As I re-read Craig Mundie's speech and came to the bullet
pointed principles of shared source philosophy, several thoughts
were percolating to the fore of my consciousness. Not least a cow
like creature moo-ing GCC.
The whole shared source philosophy is like a one way plumbing
valve. Say I come up with a great new feature, such as a tap
dancing pirate paper-clip that stabs old temporaray files with its
cutlass and tosses the trash in to the recycle bin . The paper-clip
would flow one way. Would you like my tap-dancing pirate paper-clip
and could you improve it? You could not lobby Microsoft for my work
- you would not of heard about the tap dancing pirate paper clip.
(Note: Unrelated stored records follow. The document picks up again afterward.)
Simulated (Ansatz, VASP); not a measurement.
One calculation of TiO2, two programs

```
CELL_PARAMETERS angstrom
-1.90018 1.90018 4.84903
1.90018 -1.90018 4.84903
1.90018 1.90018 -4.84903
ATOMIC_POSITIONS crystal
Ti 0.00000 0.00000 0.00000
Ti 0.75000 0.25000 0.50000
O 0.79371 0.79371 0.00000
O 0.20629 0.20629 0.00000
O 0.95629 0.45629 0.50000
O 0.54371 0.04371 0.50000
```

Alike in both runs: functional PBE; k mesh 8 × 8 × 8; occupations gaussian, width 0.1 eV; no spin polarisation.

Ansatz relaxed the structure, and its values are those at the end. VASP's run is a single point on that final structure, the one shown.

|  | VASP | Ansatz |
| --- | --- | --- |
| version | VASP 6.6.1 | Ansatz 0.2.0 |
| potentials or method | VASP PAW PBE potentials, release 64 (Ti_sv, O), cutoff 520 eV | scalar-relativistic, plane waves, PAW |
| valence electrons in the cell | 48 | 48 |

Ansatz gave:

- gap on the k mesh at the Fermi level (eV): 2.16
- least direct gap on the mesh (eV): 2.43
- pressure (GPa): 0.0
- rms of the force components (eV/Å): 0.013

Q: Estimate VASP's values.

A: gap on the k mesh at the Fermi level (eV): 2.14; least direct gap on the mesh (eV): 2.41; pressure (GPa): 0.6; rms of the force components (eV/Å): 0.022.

If Microsoft did like the tap dancing pirate paper-clip would
it be MY tap dancing pirate paper-clip?
Maybe if the intellectual property belongs to me and it is
bundled as part of the Windows next-gen supermegahyperglobalNET I
still give it away. Maybe I want to port the tap dancing pirate
paper-clip to MacOS, Gnome or KDE. Can I still do that? It isn't
entirely clear from the speech.
So, for now I drop the tap dancing pirate paper-clip, which was
just silly and decide to build a five inch orange zombie that
repeatedly says "Where Do You Want To Go Today" in a variety of
voices, such as Homer Simpson's, Barry White's and Bill Gates'. It
would have variable pitch voice control and stomp about the Windows
task bar occasionally leering "Brains, must eat brains". I may run
Windows NT 4. The first thing I need is a compiler and the shell
source code because I want the zombie to be integrated, maybe tied,
to the task bar.
I drive to my local Provantage. I'm inherently cheap so I buy
the Standard Version of Microsoft Visual C++ 6 ($85). I believe
certain features of the shell are written in Microsoft Visual
Basic, so I also pick up the Learning Edition ($87). The strange
sub-conscious cow like creature moos GCC again.
I write to Microsoft saying that I have a great idea and can I
have your access to their source code? Microsoft say no. My
employer is not part of the Enterprise Source Licensing Program. I
write back and ask for a research license. Apparently this is only
possible if I'm a member of one of 100 Academic institutions that
have access to the code. A guy with an idea cannot profit from it.
Isn't this anti the American way?
Well, Microsoft have lost the zombie and I have lost $172.
However, Luke, quite dual edged is the Microsoft source. Now that I
don't have access to the Microsoft source I'm free to show others
my paper-clip and zombie. BUT it will never truly be tied to the
taskbar. If I GPL the zombie I'm afforded a lot of protection and
others can improve on it. I can, note, still sell it. BUT it will
never truly be tied to the taskbar.
But the cost of so called professional compilers/development
environments! I've used Provantage as a price reference. Visual
Studio v6.0 Enterprise with Plus Pack for Windows 2000 $1387.45, a
nice integrated bundle. SuSE Linux v7.1 Professional Edition
$63.12, a full operating system, several compilers and several
SDK's (or development libraries as they used to be known). RedHat
Professional Server Edition $179.95 with a huge bundle of compilers
and libraries. The non Microsoft products all come with phone and
web based installation support.
Now I know that this standard argument does not factor in the
training costs. But standard training costs are not a big deal for
big companies especially as a long term investment. Compare the
costs of Microsoft and RedHat/SuSe training schemes and generally
speaking the RedHat/SuSe training schemes are cheaper. Staff may
already have Windows training, but then some staff may be Unix
savvy. In my own experience most IT departments of any great age
have at least one Unix guru gathering dust.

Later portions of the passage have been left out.